Translation musings: The Hungarian language

Oct 6, 2015 | First Edition Translations, Language, Miscellaneous, Musings, Uncategorized


Although the origins of Hungarian are still disputed by some, the majority of professional linguists agree that it belongs to the Finno-Ugric family together with Finnish and Estonian. This means that there are some systematic similarities in the vocabulary and also some grammatical resemblance to these languages. (So suffixes and noun cases galore!)

A view of Budapest, the capital of Hungary

Hungarian is spoken, well… in Hungary! However, due to historical reasons, it is also the native language of many in the surrounding countries. According to some estimates, there are 13 million native speakers in the world which makes it the most widely spoken Finno-Ugric language, preceding Finnish on the second place. Surprisingly, even though Hungary as a country has been in existence since 1000 AD (what a nice round number!), Hungarian has only been the official language of the country since 1836.  In the 19th century, following the contemporary fashion of romantic nationalism, Hungarian statesmen, poets and novelists set out to promote it over the then popular German and also to “reform” the language, making it the modern Hungarian that is spoken today.

Nowadays there is a lot of talk about the influence of English on other languages, however, one must not forget that English has also been affected by numerous languages, including Hungarian. Some English words with Hungarian origins include:

Biro: from the name of the Hungarian inventor László Bíró – whose family name incidentally means judge in Hungarian)

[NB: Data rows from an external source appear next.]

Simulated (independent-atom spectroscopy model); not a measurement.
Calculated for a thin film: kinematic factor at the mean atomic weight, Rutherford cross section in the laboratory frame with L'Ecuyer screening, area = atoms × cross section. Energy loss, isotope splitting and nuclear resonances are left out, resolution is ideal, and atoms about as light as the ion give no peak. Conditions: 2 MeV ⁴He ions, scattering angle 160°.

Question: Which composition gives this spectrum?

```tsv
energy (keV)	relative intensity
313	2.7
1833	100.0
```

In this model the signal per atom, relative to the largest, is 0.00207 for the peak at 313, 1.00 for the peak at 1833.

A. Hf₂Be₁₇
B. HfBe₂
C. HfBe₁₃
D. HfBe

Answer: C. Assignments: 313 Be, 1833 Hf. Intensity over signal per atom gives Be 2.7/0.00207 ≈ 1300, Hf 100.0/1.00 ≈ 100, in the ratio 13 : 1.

Coach: from the name Kocs, a small village where the first coaches were made. The word also found its way to many other European languages.

Sabre: the journey of this word started with the Hungarian szablya, and lead through German and French before it arrived in the English language.

Paprika: one might argue that the word has its roots in the Latin piper, however, the form used today, paprika, comes from Hungarian. It entered the English language with the help of German.